The leading actors in Royal Bay secondary’s upcoming performance of Ash Girl share a common challenge; they both have to perform in roles that are nothing like their own personalities.
Neither Chantelle Potier (Ash Girl) nor Hunter Gantzert (Prince Amir) are naturally angry or upset people, but both will try their best to portray characters with which they share few traits.
The play is based on Cinderella, but stays truer to the original, darker story than the kiddy Walt Disney version, including a truly wicked stepmother and stepsisters.
The title character is mostly a sad and lonely victim, meaning Potier has had to work extra hard to ensure that she doesn’t bring that psyche into her day-to-day life.
“Getting into that mentality and not having it affect my life outside, and being able to leave the stage and have it not follow me … it’s difficult,” she says.
Gantzert, who describes himself as a happy, friendly guy, has found it difficult to portray the rough-around-the-edges prince.
“Amir’s a very angry person. He’s coming from a war-torn country into a whole new world … for me that was just difficult,” he says.
But that’s partly why theatre director Melissa Young put the pair in their respective roles, hoping it would bring out a new side in their abilities.
“When I cast I want to hook into what they do well but also challenge them,” Young says, adding praise for both of the leading actors’ versatility while developing in their respective roles.
The story is set in a mysterious forest filled with seven deadly monsters, all of which replicate the seven deadly sins.
In addition to the usual antagonists of her evil stepmother and stepsisters, Ash Girl must battle her own insecurities.
It’s this modern and, at times, psychological look at a well-known story that drew Young to choose the play.
“I wanted a play that was a challenge for my actors. The play presented the classic story but there’s also lots and lots of different layers to it, which give them lots of acting challenges,” Young explains.
All of the play’s actors are in the school’s senior acting group – better known as the Black Wing Theatre Company – a class that takes in students keen on performing.
Working alongside the performers are the production team, made up of students from Young’s theatre production class.
Potier and Gantzert, both in Grade 12, are young veterans of the acting scene.

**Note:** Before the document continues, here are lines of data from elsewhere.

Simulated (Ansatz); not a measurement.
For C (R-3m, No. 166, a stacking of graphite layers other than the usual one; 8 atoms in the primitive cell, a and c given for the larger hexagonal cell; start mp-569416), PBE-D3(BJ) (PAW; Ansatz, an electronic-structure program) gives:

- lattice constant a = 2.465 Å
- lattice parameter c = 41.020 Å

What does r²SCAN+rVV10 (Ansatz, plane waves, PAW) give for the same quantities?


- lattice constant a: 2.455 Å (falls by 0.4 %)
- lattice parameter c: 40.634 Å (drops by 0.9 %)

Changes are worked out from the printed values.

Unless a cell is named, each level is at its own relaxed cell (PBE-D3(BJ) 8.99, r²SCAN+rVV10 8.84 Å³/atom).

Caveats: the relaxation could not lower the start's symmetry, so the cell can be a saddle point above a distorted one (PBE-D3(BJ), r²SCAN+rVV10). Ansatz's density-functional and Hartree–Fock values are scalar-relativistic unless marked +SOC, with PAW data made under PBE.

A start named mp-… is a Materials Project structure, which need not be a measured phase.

Potier has been acting in plays since she was in Grade 5, while Gantzert has taken acting classes throughout high school and been under Young’s tutelage since Grade 10. He says acting has helped him fit in with a
new social group.
“All throughout school I was never the popular kid or the sporty kid, and then in Grade 9, I decided I was going to take drama and that’s just really where I found my people,” he says.
Potier isn’t sure what her future holds, but she knows she’d like to have acting be a part of it.
“I would like to have multiple careers and I think acting would be a good one to have as well.”
And as the young stars get ready to have the curtain raised on their three-night run, there’s little doubt which scenes will command some extra rehearsal time. For Potier, it’s the transition she’ll have to make from the poor, down on her luck Ash Girl to the sparkling, beautiful belle of the ball.
But for Gantzert, his challenge is much more physical in nature.
“There are very fast scene changes where I go off down stage right and within four lines I have to come back on up stage left. There are three of us that have to run all the way around the theatre to get back on stage to be there in time,” he laughs.